Genuine success story comes as political pressure mounts to dilute or delay net zero targets. 

The latest Energy Trends (September 2025) statistics from the Department for Energy Security and Net Zero tell an important story: renewables are now responsible for over 48% of UK electricity generation, with offshore wind and marine energy continuing to climb despite slower new installations. Offshore wind alone supplied around 28% of generation, buoyed by improved capacity factors in the North Sea.

By contrast, coal has almost disappeared, contributing less than 1% of generation, and gas use has fallen by roughly 12% year-on-year, driven by mild weather and increased interconnector imports. The UK’s total fossil fuel demand is now at its lowest since records began in the 1950s.

That’s a genuine success story, one built on decades of policy stability, investment confidence, and technological innovation. But it comes just as political pressure mounts to dilute or delay net zero targets. We’re seeing narratives that frame the energy transition as a burden rather than an opportunity, a costly “green experiment” rather than the foundation of future prosperity.

That’s a mistake. The data show that clean energy isn’t a fringe ideal, it’s already the backbone of the UK’s power system. Every new offshore turbine, every interconnector, every marine demonstrator, is part of a system that’s proving we can decarbonise while maintaining security and affordability.

Rolling back net zero commitments now would not only be economically irrational, it would be strategically self-defeating. Recent allocation rounds highlight the fragility of that progress: the UK’s fifth and sixth CfD auctions saw no offshore wind bids, and the newly launched AR7 round has gone ahead with a reduced budget, underscoring ongoing cost pressures and investor caution across the sector. The transition is happening; the question is whether we lead it or lag behind it. 

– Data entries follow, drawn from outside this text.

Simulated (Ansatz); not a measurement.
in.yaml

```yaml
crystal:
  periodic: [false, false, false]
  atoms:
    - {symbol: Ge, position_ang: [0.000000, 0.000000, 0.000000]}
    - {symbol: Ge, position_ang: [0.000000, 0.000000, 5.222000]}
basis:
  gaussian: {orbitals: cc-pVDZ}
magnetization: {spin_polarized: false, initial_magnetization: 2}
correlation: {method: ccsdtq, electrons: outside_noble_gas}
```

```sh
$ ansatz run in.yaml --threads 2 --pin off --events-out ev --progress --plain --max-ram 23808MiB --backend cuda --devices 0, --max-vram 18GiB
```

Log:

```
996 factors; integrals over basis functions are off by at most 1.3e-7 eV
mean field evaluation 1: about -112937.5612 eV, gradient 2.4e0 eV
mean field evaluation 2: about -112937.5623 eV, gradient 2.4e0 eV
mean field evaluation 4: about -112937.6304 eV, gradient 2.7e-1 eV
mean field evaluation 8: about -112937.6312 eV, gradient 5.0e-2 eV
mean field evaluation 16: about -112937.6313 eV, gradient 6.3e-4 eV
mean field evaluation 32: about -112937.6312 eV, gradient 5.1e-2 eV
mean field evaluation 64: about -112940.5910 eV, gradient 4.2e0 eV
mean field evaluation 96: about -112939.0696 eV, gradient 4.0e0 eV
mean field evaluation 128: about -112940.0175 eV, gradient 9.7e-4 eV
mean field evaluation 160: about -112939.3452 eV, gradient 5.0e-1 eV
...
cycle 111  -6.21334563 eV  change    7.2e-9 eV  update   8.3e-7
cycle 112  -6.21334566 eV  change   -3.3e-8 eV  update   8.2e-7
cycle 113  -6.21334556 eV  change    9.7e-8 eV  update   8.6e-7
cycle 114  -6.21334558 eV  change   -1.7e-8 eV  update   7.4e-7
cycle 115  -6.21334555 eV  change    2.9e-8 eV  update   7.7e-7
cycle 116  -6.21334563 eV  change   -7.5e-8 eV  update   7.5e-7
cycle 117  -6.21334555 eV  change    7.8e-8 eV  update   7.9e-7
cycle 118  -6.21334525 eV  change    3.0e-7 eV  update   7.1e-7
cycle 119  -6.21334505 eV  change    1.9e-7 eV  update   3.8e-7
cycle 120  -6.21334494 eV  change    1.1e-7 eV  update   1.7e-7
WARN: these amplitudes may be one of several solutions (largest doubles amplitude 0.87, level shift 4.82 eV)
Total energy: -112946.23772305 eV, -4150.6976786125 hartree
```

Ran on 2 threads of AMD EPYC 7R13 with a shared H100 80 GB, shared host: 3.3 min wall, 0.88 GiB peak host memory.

For the marine research community, this is a pivotal moment. As offshore renewables mature from innovation to national infrastructure, the role of science is shifting, from enabling deployment to optimising coexistence, resilience, and ecosystem recovery. Continued investment in marine observation, modelling, and ecosystem research will be essential to ensure expansion remains sustainable, socially acceptable, and nature positive. The evidence generated now will shape how we balance climate security with ocean health for decades to come.